Beyoncé recently posted a picture of herself on Instagram posing against a white wall in a belted top and contrasting pencil skirt; the next day, she wore a low-cut romper during a photo shoot in some sort of basil garden.
Both looks are the work of Reuben Reuel, 28, a Brooklyn-based designer who has spent the last four years building a brand called Demestiks New York. Primarily sold on Etsy, the womenswear line is based on Dutch wax prints and other classic African patterns.
Long before Suno was a twinkle in Net-a-Porter’s eye, Reuel was using traditional fabrics to make garments for the women he met at church in his hometown of Virginia Beach. He would take their orders after Sunday service and create one-off garments based on what each client needed. As word of mouth spread, he developed a loyal following of locals — and eventually moved to New York to launch his own brand in 2009. With his bold use of color and indie fashion-girl aesthetic, his work has a vintage, girly quality to it. It draws on the bolder elements that came out of the ’70s and ’80s — peplums, dolman sleeves, and oversize bows. Think of him as Bushwick’s answer to Stella Jean.
Reuel talked to the Cut about his Garment District beginnings, the road to Beyoncé’s closet, and why he’ll always make his dresses available on Etsy.
How did Beyoncé discover you?
I mean, what am I doing with Beyoncé wearing my clothes right now? [Laughs.] Well, my first celebrity was, believe it or not, Michelle Williams of Destiny’s Child. She was doing Fela! at the time and wanted to incorporate the African print in a stylish way when she did interviews. For the longest [time], everyone was telling me, "You should dress Solange; she lives in Brooklyn." But it ended up coming from Beyoncé. A friend of mine is one of Beyoncé’s stylists and told me she wanted to pull some things for her. But you never know if the celebrity will ever wear it. When I found out she did and posted it online, I was driving and my friend in the car was checking Instagram and told me. I screamed and nearly got in a car accident.
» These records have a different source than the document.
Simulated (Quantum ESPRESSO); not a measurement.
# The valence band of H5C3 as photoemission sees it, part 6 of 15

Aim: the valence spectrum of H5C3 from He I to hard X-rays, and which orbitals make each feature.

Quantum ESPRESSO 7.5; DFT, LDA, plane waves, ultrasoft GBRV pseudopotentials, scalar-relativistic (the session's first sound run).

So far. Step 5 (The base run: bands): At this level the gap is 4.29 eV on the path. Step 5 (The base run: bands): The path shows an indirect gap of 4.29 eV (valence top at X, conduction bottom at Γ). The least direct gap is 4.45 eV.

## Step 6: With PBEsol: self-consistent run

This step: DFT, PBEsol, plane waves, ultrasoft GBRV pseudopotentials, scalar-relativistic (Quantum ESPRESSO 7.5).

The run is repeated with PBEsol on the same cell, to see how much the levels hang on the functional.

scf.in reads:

When did you first feel the urge to design clothing?
I guess you could say I was 5 or 6 years old. I gave my mother and sister tips on what to wear. I’d help them pick their clothes out. And then I took a Home Economics class in middle school and that’s when I really learned about sewing. I guess I always had the eye.
When did it go from childhood hobby to potential career?
I went to a vocational school to study fashion design my junior and senior years of high school. Being able to learn how to make patterns and drape fabric made me fall in love with fashion even more. I later went to the Art Institute of New York City. I knew that I had to move to New York. I didn’t finish school, though, because it got too expensive. But I got internships, and through my internships I learned a lot about the Garment District and began to form my own relationships with the fabric vendors. I told myself that I wanted to support the Garment District as much as I could.
What made you want to start your own line?
I wanted to make clothes that were comfortable for women of all sizes that aren’t necessarily readily available. As you know, Virginia does not have a lot of toothpicks walking around. I decided to offer the clothes in XS to 4X. Whatever I designed had to look great on a woman who wore XS or 4X.
And how did Dutch wax prints enter the picture?
I began using them when a client requested it. A lot of people use them now. So I’m going to potentially transition into other fabrics. I don’t want to just be the African-print guy. For me, it’s about finding unique fabrics in the garment district. It’s not just about the wax print.
Do you ever worry about making your work stand out from all of your competitors using similar prints?
I think about the styling of the garment before I even design it. What can it do? How can it change over time? And my price point matches the garment you’re getting. A lot of people who want the print aren’t willing to pay $600 when you can only wear it once, put it in the back of the closet, and then have to reintroduce it again later. A lot of my customers are looking at cost per wear.
You only sell on Etsy at the moment. Now that Beyoncé has happened, will you branch out?
My clients live everywhere — London, France, Italy, Australia, Angola, China, Japan, Korea, Kuwait, Germany, all over. If I sold to a boutique, I’d be limiting myself to that shop and its foot traffic. I’ve had stockists contact me asking for wholesale orders. But online is best for me. I don’t want to ever be in a department store. I feel like that’s a graveyard to me. I don’t do large quantity. My goal is to keep this special, for my customers to feel like it’s personal.